Mittelstaedt, who arrived at UD in 2017 from the University of Wyoming, said the redesign came about last spring, when UD’s marketing department wanted to invest resources in sprucing up the business school.

“University marketing wanted to reinforce the messages that we were trying to send to students,” he said. “And we did some focus groups with faculty and staff and asked them, what did they think was important. Out of these focus groups, raising Miriam Rosenthal’s profile came about.”

UD dedicated Miriam Hall in Rosenthal’s memory in 1966, a year after her death.

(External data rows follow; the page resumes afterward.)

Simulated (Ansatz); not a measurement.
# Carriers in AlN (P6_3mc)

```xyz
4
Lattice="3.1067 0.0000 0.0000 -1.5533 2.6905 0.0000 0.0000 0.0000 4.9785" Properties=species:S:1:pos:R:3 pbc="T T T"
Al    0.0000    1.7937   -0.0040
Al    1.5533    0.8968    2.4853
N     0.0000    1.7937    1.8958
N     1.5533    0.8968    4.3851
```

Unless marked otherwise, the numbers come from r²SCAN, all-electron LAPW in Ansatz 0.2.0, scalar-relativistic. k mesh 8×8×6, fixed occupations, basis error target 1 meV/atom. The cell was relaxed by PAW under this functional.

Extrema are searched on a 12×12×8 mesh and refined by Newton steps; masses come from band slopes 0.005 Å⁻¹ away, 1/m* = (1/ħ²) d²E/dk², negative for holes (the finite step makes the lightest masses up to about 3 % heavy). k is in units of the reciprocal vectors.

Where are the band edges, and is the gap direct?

Miriam Rosenthal, 1900-1965

The Observer confirmed with individuals who were close with Rosenthal that university leadership at the time demurred at the notion of putting a Jewish last name on one of the Catholic institution’s buildings.

Archbishop Karl J. Alter of the Roman Catholic Diocese of Cincinnati presided over the dedication ceremony, blessing the building and its various rooms, according to The Dayton Daily News. The plaque dedicated at the time states that Miriam Hall was dedicated to Miriam Rosenthal “as a lasting memorial of her friendship, her inspiration, her counsel, and her generous assistance in the development of the University of Dayton. Her leadership and devotion to the cause of the university for more than ten years made possible the complex of four buildings in this area of the campus.”

Until the atrium’s redesign, the plaque was displayed in an entryway; now it’s surrounded by the new Rosenthal exhibit.

“Students walked by that plaque a thousand times in their career and never noticed it,” Mittelstaedt said. “It was important to me that we raise her profile. If I had a preference, we would call it Miriam Rosenthal Hall.”

The building’s name notwithstanding, UD has had a record of positive relations with Dayton’s Jewish community going back at least to the 1930s. In a 2010 interview with The Observer months before he died, Milton A. Marks, then 92, noted that “a lot of us went to the University of Dayton…at that time…(it) had a good Jewish population. The Society of Mary was not antisemitic in any way.”

In the years following the 1965 Second Vatican Council, which redefined the Catholic Church’s approach to Jews and Judaism, Dayton’s Jews and Catholics came together to establish the Dayton Christian Jewish Dialogue in 1970, and then to host the first National Workshop on Catholic-Jewish Relations, at Dayton’s Bergamo Center in 1973.

Just around the corner from the Rosenthal exhibit is UD’s Davis Center for Portfolio Management, where finance students learn to build and manage equity portfolios using university funds. Since last year, they’ve also been managing $1.7 million from seven family funds with The Dayton Foundation.

“They are now working for seven families who are investing for philanthropic reasons,” Mittelstaedt said. “The students, through this experience, are going to learn why people are philanthropists, why they give their resources to others. And that is truly the spirit of Miriam Rosenthal.”